With approximately 15 business days left to price new deals and only four fixed-rate conduit transactions still left in the pipeline, some CMBS market participants say that last week's abrupt removal of a $716.3 million GMAC offering might upset the visible supply/demand equilibrium of the market, especially in regard to investors' demand for triple-A paper.

According to market sources, the conduit, GMAC Commercial Mortgage Securities 2001-C3, was pulled last Tuesday due to a technical violation of Securities and Exchange Commission regulations governing the quiet period during which a CMBS deal is being marketed and priced. While an official at Deutsche Bank, a co-lead on the offering, had no comment on the matter, outside sources indicate that a trader at the firm inadvertently sent an internal sales memorandum to one of his standard Microsoft Office lists that included a customer in the transaction.

Insiders say that the customer was involved in one or more of the privately placed parts of the offering and immediately recognized the significance of what he received and contacted Deutsche Bank, who then notified Goldman Sachs and GMAC. The banks collectively resolved to delay the transaction and also informed the SEC of the violation.

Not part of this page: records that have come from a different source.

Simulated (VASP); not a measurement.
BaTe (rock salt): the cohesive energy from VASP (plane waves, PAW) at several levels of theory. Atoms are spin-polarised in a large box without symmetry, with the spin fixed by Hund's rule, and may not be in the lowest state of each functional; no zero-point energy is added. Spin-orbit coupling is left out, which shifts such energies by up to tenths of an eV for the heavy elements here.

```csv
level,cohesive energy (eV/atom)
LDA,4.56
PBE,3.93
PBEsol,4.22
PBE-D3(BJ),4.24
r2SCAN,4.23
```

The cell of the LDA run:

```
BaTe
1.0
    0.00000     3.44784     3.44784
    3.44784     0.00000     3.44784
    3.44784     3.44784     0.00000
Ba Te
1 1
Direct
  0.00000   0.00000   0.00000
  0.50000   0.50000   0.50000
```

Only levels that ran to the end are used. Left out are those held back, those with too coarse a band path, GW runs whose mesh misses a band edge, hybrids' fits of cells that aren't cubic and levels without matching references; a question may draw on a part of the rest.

For many market players the incident brought to mind the pulling of a $1.37 billion CMBS from Lehman Brothers and UBS Warburg in late March of 2000. In that instance, the deal was removed from the market and delayed more than a month after Warburg executive Brian Harris spoke about the transaction at length, on the record, to Mortgage-Backed Securities Letter, a precursor to ASR (see MBSL 3/27/00 and MBSL 4/03/00). At that time, lawyers for the co-leads were concerned that Harris' statements - which included comments comparing the relative value of the deal to other deals in the market - might be construed as violating SEC laws.

While the current GMAC situation is different, market analysts contend that examining the ramifications of the earlier situation might be a good gauge to determine the length of time that the GMAC deal would be delayed before re-entering the market. "The LB/UBS incident would probably be the best gauge of how long the safety precautions measures would take before this deal goes forward," said a CMBS analyst. "And it is a significant period of time, probably at least 60 calendar days. And then the underwriter has to update all disclosure documents, including the red. It's the updating process that is the problem."

The cancellation and subsequent revival of a deal is a time-consuming matter: Not only are there two sets of remittance reports on all of the loans - which changes the principal factors of the transaction - but rating agencies are liable to revisit the deal. Moreover, the underwriter usually has to recalculate every number on the transaction as well as rewrite the registration and marketing materials.

Furthermore, if an underwriter proceeds with an offering under these circumstances, it gives a free right to all of the initial holders of the security to litigate, should the performance of the bonds disappoint.

"This all takes a lot of time and money," the analyst said. "GMAC can't get this deal done in 2001."

Pent-up demand?

Some market participants suggested that the removal of the GMAC deal and the recent heavy buying of multifamily-concentrated deals by the Agencies could cause CMBS spreads to tighten. After all, the shortage of AAA's has been an issue since Sept. 11, but the situation has been exacerbated by the high multifamily components of two recently priced deals, the $1.035 billion JPMCCMS 01-C1 and the $958.65 million FUNBCM 01-C4.

The JPMorgan deal was 32% multifamily, which meant the triple-A's were not even offered to investors. The FUNB was 34% multifamily, so it is likely that the triple-A's were also bought up by an Agency and hence not widely available. So with two weeks left there are only four fixed-rate conduit deals left for investors to buy triple-A's: CSFB, JPMorgan/CIBC, a Salomon Smith Barney conduit and the TOP5 transaction.

This all points to a somewhat pent-up demand for triple-As, some sources said, but another CMBS strategist made the counterpoint, saying: "While the shortage of triple-A paper could tighten CMBS spreads slightly in the near-term, we don't expect a significant move, as in the last two weeks of the year the market will see four more fixed-rate transactions and CMBS investors have alternative debt products available.

"Specifically, we continue to have a neutral recommendation on triple-A CMBS spreads, given where they price relative to Agencies and swaps."

Another analyst was in agreement, adding that if there was such a pent-up demand, the CMBS basis would be narrowing sharply, and it is not. "We could see a narrowing of spreads, but that's attributed to an improvement in swaps. Not only that, but we are awash in deals. So I am skeptical that the narrowing of spreads is anything other than a swaps-related phenomenon."

Still, last week's FUNB deal certainly benefited from the changed market landscape following the removal of the GMAC deal: all tranches tightened at launch (see story p.15).